With its calls for “strong, traditional families” and the “reinvigoration of American spiritual and cultural health,” the latest National Security Strategy is a major departure not only from its immediate predecessor, but even the first Trump administration’s.
A longer version of the NSS, circulated before the White House published the unclassified version late Thursday night, shares the main points: competition with China, withdrawal from Europe’s defense, a new focus on the Western Hemisphere. But the unpublished version also proposes new vehicles for leadership on the world stage and a different way to put its thumb on the scales of Europe’s future—through its cultural values.

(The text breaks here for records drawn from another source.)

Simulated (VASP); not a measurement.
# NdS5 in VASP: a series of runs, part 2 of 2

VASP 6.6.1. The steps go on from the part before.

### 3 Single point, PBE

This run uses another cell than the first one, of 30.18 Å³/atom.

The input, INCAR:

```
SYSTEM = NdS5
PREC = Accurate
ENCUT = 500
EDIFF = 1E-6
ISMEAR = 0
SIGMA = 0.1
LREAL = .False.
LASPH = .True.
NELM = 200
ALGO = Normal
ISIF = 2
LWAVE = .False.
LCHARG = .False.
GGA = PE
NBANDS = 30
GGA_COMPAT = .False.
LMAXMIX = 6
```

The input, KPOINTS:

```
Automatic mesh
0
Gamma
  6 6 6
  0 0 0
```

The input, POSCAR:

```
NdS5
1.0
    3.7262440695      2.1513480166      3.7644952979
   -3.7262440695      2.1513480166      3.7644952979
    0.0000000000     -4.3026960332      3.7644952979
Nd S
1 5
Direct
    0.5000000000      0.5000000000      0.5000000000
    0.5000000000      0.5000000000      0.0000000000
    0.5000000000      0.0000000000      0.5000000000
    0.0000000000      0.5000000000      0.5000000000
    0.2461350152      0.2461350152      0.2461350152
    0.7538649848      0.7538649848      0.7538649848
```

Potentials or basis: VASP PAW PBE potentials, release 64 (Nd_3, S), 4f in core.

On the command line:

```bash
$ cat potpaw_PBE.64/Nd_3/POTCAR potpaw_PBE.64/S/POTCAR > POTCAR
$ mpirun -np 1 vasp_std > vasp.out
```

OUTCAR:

Here are some takeaways from the unpublished version, which was reviewed by Defense One.
“Make Europe Great Again”
While the publicly released NSS calls for the end of a “perpetually expanding NATO,” the full version goes more into the details of how the Trump administration would like to—quote—“Make Europe Great Again,” even as it calls on European NATO members to wean themselves from American military support.
Working from the premise that Europe is facing “civilizational erasure” because of its immigration policies and “censorship of free speech,” the NSS proposes to focus U.S. relationships with European countries on a few nations with like-minded—right-wing, presumably—current administrations and movements.
Austria, Hungary, Italy, and Poland are listed as countries the U.S. should “work more with…with the goal of pulling them away from the [European Union].”
“And we should support parties, movements, and intellectual and cultural figures who seek sovereignty and preservation/restoration of traditional European ways of life…while remaining pro-American,” the document says.
The C5
Over the summer, President Trump made headlines when he lamented the expulsion of Russia from the Group of Eight—now the Group of Seven—as a “very big mistake.” He even suggested that he’d like to see China added to form a “G9.”
His national security strategy proposes taking this a step further, creating a new body of major powers, one that isn’t hemmed in by the G7’s requirements that the countries be both wealthy and democratically governed.
The strategy proposes a “Core 5,” or C5, made up of the U.S., China, Russia, India and Japan—which are several of the countries with more than 100 million people. It would meet regularly, as the G7 does, for summits with specific themes.
First on the C5’s proposed agenda: Middle East security—specifically, normalizing relations between Israel and Saudi Arabia.
“Hegemony wasn’t achievable”
The full NSS also spends some time discussing the “failure” of American hegemony, a term that isn’t mentioned in the publicly released version.
“Hegemony is the wrong thing to want and it wasn’t achievable,” according to the document.
In this context, hegemony refers to the leadership by one country of the world, using soft power to encourage other countries to consent to being led.
“After the end of the Cold War, American foreign policy elites convinced themselves that permanent American domination of the entire world was in the best interests of our country,” the NSS states. “Yet the affairs of other countries are our concern only if their activities directly threaten our interests.”
The administration appears to be using this reasoning to bow out of the U.S.’s role in defending Europe, while turning its attention to Venezuela-based drug cartels.
“The Trump administration inherited a world in which the guns of war have shattered the peace and stability of many countries on many continents,” the NSS reads. “We have a natural interest in ameliorating this crisis.”
The document says it shouldn’t be up to the United States to do it all alone—but also, China and Russia should not be allowed to replace U.S. leadership. The strategy suggests partnering with “regional champions” to help maintain stability.
“We will reward and encourage the region’s governments, political parties, and movements broadly aligned with our principles and strategy,” according to the document. “But we must not overlook governments with different outlooks with whom we nonetheless share interests and who want to work with us.”